UNITED NATIONS: The head of the UN agency that helps 5.3 million Palestinian refugees on Monday urged donors who filled a $446 million hole in its budget last year after the Trump administration drastically cut the US contribution to be equally generous this year.
“Last year we had an extraordinary crisis and an out of the ordinary response,” Pierre Krahenbuhl said in an interview with The Associated Press. “Our humble request to all the donors is: Please keep your funding levels at the same level as 2018.”
He said he has been thanking donors for their “exceptional” contributions that enabled the UN Relief and Works Agency to fund its entire 2018 budget of $1.2 billion.
Krahenbuhl said the agency, known as UNRWA, also adopted a $1.2 billion budget for 2019, and this year it is getting nothing from the United States. Last year, the Trump administration gave $60 million, a dramatic reduction from the $360 million it provided in 2017, when the United States was the agency’s largest donor.

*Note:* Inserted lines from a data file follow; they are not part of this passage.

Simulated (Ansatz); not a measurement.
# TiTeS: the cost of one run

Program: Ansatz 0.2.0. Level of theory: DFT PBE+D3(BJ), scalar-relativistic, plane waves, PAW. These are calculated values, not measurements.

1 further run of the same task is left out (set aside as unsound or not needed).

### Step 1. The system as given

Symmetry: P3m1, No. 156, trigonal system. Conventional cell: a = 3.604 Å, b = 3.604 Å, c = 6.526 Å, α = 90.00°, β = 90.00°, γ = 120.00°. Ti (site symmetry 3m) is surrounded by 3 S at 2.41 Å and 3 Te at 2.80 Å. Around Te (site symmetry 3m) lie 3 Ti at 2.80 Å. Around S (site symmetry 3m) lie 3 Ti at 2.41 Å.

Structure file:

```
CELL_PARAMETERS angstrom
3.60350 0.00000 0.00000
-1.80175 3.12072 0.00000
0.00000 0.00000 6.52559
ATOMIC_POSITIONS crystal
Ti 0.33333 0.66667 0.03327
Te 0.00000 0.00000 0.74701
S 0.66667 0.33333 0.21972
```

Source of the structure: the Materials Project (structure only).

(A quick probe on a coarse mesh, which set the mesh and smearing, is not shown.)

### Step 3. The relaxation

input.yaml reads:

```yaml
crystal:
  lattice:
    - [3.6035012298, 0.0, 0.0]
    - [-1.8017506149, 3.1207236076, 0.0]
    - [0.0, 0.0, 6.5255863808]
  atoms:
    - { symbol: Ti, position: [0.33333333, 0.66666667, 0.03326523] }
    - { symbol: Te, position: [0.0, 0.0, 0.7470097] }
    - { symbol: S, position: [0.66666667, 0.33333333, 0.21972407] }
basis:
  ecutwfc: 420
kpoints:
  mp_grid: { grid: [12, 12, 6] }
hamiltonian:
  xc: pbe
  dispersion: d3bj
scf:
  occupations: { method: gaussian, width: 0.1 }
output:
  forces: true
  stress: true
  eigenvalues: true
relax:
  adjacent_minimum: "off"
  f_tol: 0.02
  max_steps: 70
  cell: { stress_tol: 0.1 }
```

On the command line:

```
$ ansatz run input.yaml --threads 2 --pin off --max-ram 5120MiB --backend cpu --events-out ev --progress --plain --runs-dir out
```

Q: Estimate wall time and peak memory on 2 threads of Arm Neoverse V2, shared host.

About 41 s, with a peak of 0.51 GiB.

US President Donald Trump said in January 2018 that the Palestinians must return to peace talks to receive US aid money — a comment that raised alarm from leaders of 21 international humanitarian groups, who protested that the administration’s link between aid and political objectives was “dangerous.”
Krahenbuhl said the campaign that UNRWA launched immediately after the US slashed its contribution succeeded as a result of “very important donations,” starting with the European Union, which became the agency’s biggest donor. He said 40 countries and institutions increased funding to UNRWA, including Germany, United Kingdom, Sweden, Japan, Canada and Australia. Qatar, Saudi Arabia, United Arab Emirates and Kuwait each gave $50 million, he said.
“Countries that supported us last year I would say were extremely proud to contribute to the solution,” Krahenbuhl said.
Last year, he said, the number of multi-year funding agreements with donors rose to 19.
So UNRWA right now is in “a somewhat better position” than it was last year, with a shortfall of just over $200 million, Krahenbuhl said.
So far this year, the agency has received $245 million and is expecting $100 million more, he said, which means it should be financially OK until about May.
“But from then on we’ll start to ... reach some crisis points,” Krahenbuhl said.
He said UNRWA is thinking about holding some events in the next two or three months “to collectively mobilize the donor community.” In June, he said, there will be a pledging conference at which the UN and donors will take stock of the agency’s financial situation.
Krahenbuhl said he is committed to making up for the $60 million that UNRWA is losing from the United States this year through internal cost saving measures to reduce the agency’s expenditures.
“That’s going to hurt, but that’s where we feel our financial responsibility, so that we preserve the trust that was generated by the level of donors,” he said, noting that UNRWA last year saved $92 million.
Krahenbuhl said donors recognize the agency does important work. He pointed to the 280,000 boys and girls in UNRWA schools in Gaza and the food assistance the agency provides to 1 million people there every three months. “That’s half of Gaza’s population,” he said.
The UNRWA chief also said that continuing the agency’s services to Palestinian refugees in Syria, Lebanon, Jordan, Gaza and elsewhere in the Mideast “is in everybody’s interest” and important for stability in the region.
“If you take Gaza right now ... it’s continuously at the razor’s edge,” Krahenbuhl said, stressing that any shift in humanitarian assistance or conditions that people live in “can trigger the need for justification, or the excuse ... to go back to war.”
Noting his own experience in the 2014 war between Israel and Hamas, which controls Gaza, Krahenbuhl said, “this is absolutely devastating and needs to be avoided.”